Mark Carney’s “Values”: The last DEI champion standing

Author: Cosmin Dzsurdzsa

Carney’s “Values”: A new investigative series by True North that takes the Liberal leadership hopeful’s own words as a launch pad to uncover his beliefs, background and vision for the world. Read the first part on carbon taxes here and the second part on central bank digital currencies here.

For nearly two decades, Mark Carney has styled himself as the steady hand of global finance—a technocrat whose expertise has guided institutions like the Bank of Canada, the Bank of England, and the United Nations.

But as he positions himself to become the next likely prime minister of Canada, Carney is increasingly presenting himself as the last champion of diversity, equity and inclusion in an era where public and private support for such measures is waning.

“While America engages in a war on woke, Canadians will continue to value inclusiveness,” Carney said in a recent speech during his leadership campaign.

It’s a familiar refrain from a man who, during his tenure as governor of the Bank of England, turned the country’s nearly 330-year-old preeminent finance institution onto the task of implementing “unconscious bias training,” diversity quotas, and identity-based hiring.

But as the broader public grows skeptical of DEI’s excesses—where merit often takes a backseat to ideology—Carney’s insistence on maintaining this course raises serious questions about his priorities.

Carney has long blended economic policy with ideological activism. In a 2017 speech as the governor of the Bank of England, he laid out the central bank’s three-pronged approach to increasing diversity: inclusive recruitment, developing an inclusive culture, and creating inclusive communications.

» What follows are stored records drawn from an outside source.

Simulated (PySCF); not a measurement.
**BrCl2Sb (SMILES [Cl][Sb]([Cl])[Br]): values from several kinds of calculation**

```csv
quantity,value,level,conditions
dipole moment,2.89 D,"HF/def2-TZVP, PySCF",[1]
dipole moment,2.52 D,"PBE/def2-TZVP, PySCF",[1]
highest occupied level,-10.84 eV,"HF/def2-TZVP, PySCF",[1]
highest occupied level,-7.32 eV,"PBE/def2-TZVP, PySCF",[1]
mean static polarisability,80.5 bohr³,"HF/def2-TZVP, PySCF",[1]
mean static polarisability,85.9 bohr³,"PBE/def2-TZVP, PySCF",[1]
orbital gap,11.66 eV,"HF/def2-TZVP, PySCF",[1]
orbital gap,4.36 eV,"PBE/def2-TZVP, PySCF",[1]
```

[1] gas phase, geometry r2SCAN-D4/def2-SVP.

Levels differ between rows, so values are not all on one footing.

The initiative included mandatory bias training for leadership, setting identity-based hiring targets, and embedding DEI principles into the assessment of employee performance.

“This training is part of our broader focus on values. Values count heavily when assessing performance and reward,” Carney emphasized at the time. “All managers—including myself—are assessed by colleagues on their values and behaviours.”

Rather than prioritizing economic stability, Carney pushed a vision where the central bank’s role was not just to regulate currency, but to purge wrongthink.